As the hour of his much-anticipated announcement approached, however, both sides sought to give the president some last-minute advice.
"If the president comes out with [a] decision short of the one that we hope he will make, it will be my expectation that we will schedule legislation sometime this fall … to fully fund stem-cell research," Senate Majority Leader Tom Daschle, D-S.D., told reporters on Capitol Hill.
"To the president we say, 'Do not reduce human life to laboratory rats.' To the president we say, 'Do not use human life to fulfill scientific experiment,'" the Rev. Patrick Mahoney, director of the Christian Defense Coalition, said at a demonstration outside the White House.
Mahoney said if the president has decided to abandon the position he took during the 2000 campaign, "he is writing his own script for being a one-term president — Mr. Bush will lose a major constituency."
Key Supporter ‘Comfortable’ With Bush Decision
The issue had divided the president's political party as well as many of his own advisers. Health and Human Services Secretary Tommy Thompson was a strong supporter of stem-cell research as governor of Wisconsin and had urged the president to approve federal funding. But chief political adviser Karl Rove warned Bush that doing so risked alienating his conservative political base as well as many Catholics, a key group of swing voters.
Thompson appeared to suggest today that Bush has not decided to ban federal funding.
"I'm fairly comfortable with the decision that the president is going to make," he said in an interview with ABCNEWS' Good Morning America. "And I'm confident that the American people will be as well."
Administration officials said previously that Bush had been exploring a possible compromise on the issue — a policy that would allow funding for the controversial research, but with certain restrictions.
Bush's most comprehensive remarks so far on stem-cell research came during his trip to Europe last month.

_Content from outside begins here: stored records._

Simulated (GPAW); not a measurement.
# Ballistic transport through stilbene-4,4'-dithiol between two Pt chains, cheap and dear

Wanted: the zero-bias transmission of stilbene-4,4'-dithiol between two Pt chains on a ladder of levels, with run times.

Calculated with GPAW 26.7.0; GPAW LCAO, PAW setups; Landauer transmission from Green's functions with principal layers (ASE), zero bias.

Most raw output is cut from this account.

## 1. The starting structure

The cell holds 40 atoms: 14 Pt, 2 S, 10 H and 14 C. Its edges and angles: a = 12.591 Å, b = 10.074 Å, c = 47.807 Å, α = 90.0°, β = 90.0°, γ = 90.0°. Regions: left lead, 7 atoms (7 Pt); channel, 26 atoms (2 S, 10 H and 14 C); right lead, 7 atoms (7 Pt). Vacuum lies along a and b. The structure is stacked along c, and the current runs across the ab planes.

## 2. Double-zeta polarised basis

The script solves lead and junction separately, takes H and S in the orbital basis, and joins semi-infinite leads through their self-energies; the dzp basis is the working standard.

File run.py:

"I take this issue very seriously, because it is an issue that, on the one hand, deals with so much hope — hope that perhaps through research and development we'll be able to save lives," he said at a July 23 news conference in Rome."[But,] it's also an issue that has got serious moral implications."
Bush will make his announcement tonight from his ranch in Crawford, Texas, where he is spending the bulk of a monthlong working vacation.